NEW DELHI: Shaheen Bagh, a colony of Jamia Nagar in South East Delhi, had no any specific recognition until it became a center of agitation against the discriminatory citizenship law passed on December 11, 2019, during the Monsoon session of parliament by the Narendra Modi Government under the stewardship of his trusted lieutenant, Amit Shah, Home Minister of India.  

The first spark of agitation had ignited from Jamia Millia Islamia, a central university, when it’s bright and visionary students soon got the wind about what this new amendment in the Indian citizenship law was going to do to the Indian Muslims.

Soon people realized that if the government succeeds in implementing it with the deadly cocktail of the proposed national register of the citizen’s law (NRC) as the government had haphazardly implemented in Assam, it will render hundreds and thousands of the rightful citizens of this country in no time stateless. And then, they would be thrown into the detention centers like their  Assamese brethren who were put into detention camps many lakhs in numbers. They were primarily Muslim, who had migrated from Bangladesh during its formation as an independent nation in 1971.

The agitation, which started by a few students, reached the Shaheen Bagh also. The unique aspect of this agitation was that it was spearheaded mainly by young and old-women of the area. They came from all backgrounds, first in small numbers, then in hordes. From extremely poor to lower middle class and middle class. None had thought that the agitation would go longer and create a history of its kind as the long sit-in by Muslim women in the entire history of the world. 

It was not a mean achievement that as the agitation peaked, it soon drew the attention of the world media towards it. International and national newspapers, news channels, and news portals published stories and carried broadcasts to attract the attention of the world. From a high profile, politicians like Joe Biden and Kamala Harris to scores of others spoke in its favor and expressed their concern towards this discriminatory law.

Other important people of different walks of life as writers, social activists, journalists, and politicians, came to the protest site to express their solidarity with the protesters who had been strenuously dubbed as anti-national by the spineless government-sponsored electronic and print media regularly. Their only concern was to abuse the protesting women and men with the filthiest words they could conjure up at that time. Some BJP leaders openly threatened to shoot the protesting Muslims like puppies in the streets. Unfortunately, many dozens got killed due to the discriminatory police firing in many cities, especially in UP.  The Indian Police always look eager in rush to please their political masters rather than protecting and implementing law and order enshrined to them by the constitution. Even the top court of India thought better to maintain silence over these brutalities and breach of law openly.

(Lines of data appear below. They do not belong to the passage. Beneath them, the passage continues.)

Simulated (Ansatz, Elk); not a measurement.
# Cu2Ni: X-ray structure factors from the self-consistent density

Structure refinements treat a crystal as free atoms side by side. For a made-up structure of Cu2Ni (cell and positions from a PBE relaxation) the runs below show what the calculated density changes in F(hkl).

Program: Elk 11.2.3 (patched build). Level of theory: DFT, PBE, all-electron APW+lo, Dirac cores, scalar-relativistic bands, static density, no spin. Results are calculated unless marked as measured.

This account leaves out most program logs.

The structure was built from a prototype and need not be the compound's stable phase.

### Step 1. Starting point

It has always been the case that India prided itself on upholding its secular values and its long vibrating democracy in the world since it got the freedom from the British imperialistBut for the last two decades, things are not the same as they used to be earlier. In the Congressregime also, numerous times, India did bleed profusely with communal and sectarian riots against Muslims in the length and breadth of this country and during the infamous Sikh riot of 1984 after the death of Prime Minister Indira Gandhi.

The Time magazine has again brought the good and bad memories of Shaheen Bagh, Jamia Millia Islamia, Jawaharlal Nehru University, and hundreds of other such Shaheen Baghs to every mind which had cropped up across the country emulating the original Shaheen Bagh of Delhi.

What a great irony for this country that the iconic Time magazine has picked up an illiterate faceless old lady of Shaheen Bagh along with the world fame Prime Minister of India, Narendra Modi, among this year’s top 100 men and women of the world. Indian actor Aushman Khurana could also secure a place as the most influential person of the year through his realistic acting.

The words which have been used for these three distinct faces of India invite serious deliberations. The 82-year-old woman, Bilkis, has been described as a great symbol of resistance in a nation where the voices of women and minorities being systematically drowned out by the majoritarian politics of the Modi regime and inspired peaceful copycat protests across the country. 

About Narendra Modi, The Time wrote that he has emerged as a leader who undermined the long-cherished democratic values and targeted Indian Muslims as a second class citizen. India’s democracy fell deep into the shadow under his leadership.

Shaheen Bagh, no doubt, has created history, and it will be remembered for a long time to come for its contribution to the peaceful resistance of the world.